This year, the Global Pension Index compares 47 retirement income systems across the globe and covers 64 per cent of the world’s population.
The Global Pension Index uses the weighted average of the sub-indices of adequacy, sustainability and integrity to measure each retirement system against more than 50 indicators. The 2023 Global Pension index includes three new retirement income systems Botswana, Croatia, and Kazakhstan.
The report also revealed that falling birth rates has put pressure on several economies and pension systems over the longer term, negatively affecting the sustainability scores for countries like Italy and Spain.
Several Asian systems, however, including mainland China, Korea, Singapore, and Japan, have undertaken reforms to improve their scores in the last five years.
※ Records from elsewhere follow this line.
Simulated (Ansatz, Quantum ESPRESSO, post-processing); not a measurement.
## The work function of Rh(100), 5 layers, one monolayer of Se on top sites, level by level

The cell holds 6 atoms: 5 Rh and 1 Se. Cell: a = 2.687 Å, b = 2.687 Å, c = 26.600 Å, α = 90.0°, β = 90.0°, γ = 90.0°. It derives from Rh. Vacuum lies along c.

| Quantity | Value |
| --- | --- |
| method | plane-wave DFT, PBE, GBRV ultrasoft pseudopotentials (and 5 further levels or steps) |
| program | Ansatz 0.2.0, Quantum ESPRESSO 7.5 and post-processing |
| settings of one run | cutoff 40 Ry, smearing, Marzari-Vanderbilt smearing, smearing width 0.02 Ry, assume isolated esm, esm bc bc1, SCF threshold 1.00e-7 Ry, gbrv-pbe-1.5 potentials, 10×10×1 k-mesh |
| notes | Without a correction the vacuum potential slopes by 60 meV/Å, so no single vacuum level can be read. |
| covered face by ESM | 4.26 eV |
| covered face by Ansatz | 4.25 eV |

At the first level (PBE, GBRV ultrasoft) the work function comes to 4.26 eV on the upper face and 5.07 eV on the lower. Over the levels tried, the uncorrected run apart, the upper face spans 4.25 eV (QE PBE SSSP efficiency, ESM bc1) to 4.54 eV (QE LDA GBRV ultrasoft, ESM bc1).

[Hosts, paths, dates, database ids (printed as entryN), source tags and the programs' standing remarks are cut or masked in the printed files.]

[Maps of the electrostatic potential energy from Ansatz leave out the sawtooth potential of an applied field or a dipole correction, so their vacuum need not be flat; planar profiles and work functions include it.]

The report further stated that India’s retirement income system comprises an earnings-related employee pension scheme, a DC (defined contribution) employee provident fund (EPFO) and supplementary employer-managed pension schemes that are largely DC in nature.
The government schemes have been launched as part of the universal social security programme aimed at benefiting the unorganised sector, said the report.
“Changes in workforce dynamics, employment and family patterns have brought formal sources of retirement to the forefront. While there is improvement in the net pension replacement rate and participation in private pension plans, which is reflected in the value of adequacy and sustainability sub-indices, the coverage of the Indian workforce under private pension plans is still very low (6 per cent),” Mercer – Health and Wealth, India Business Leader Preeti Chandrashekhar stated.
Given that India does not have a mandated public pension plan with contributions linked to earnings that aims at replacing some pre-retirement income, a Social Security System that increases coverage of unorganised workforce as well as the self-employed would further improve the efficacy of the system, she said.
“There is a growing focus on making India a full pensionable society and the government has undertaken a number of measures towards this. Facilitating further participation in private pensions would encourage higher levels of private savings.
“Focus on funding of gratuity plans, improved communication in terms of disseminating information to the members would go a long way in improving the governance and overall index value. The results from this year’s Mercer CFA Institute Global Pension Index show that India’s pension system is slowly but firmly getting stronger, with more opportunity for improvements,” she added.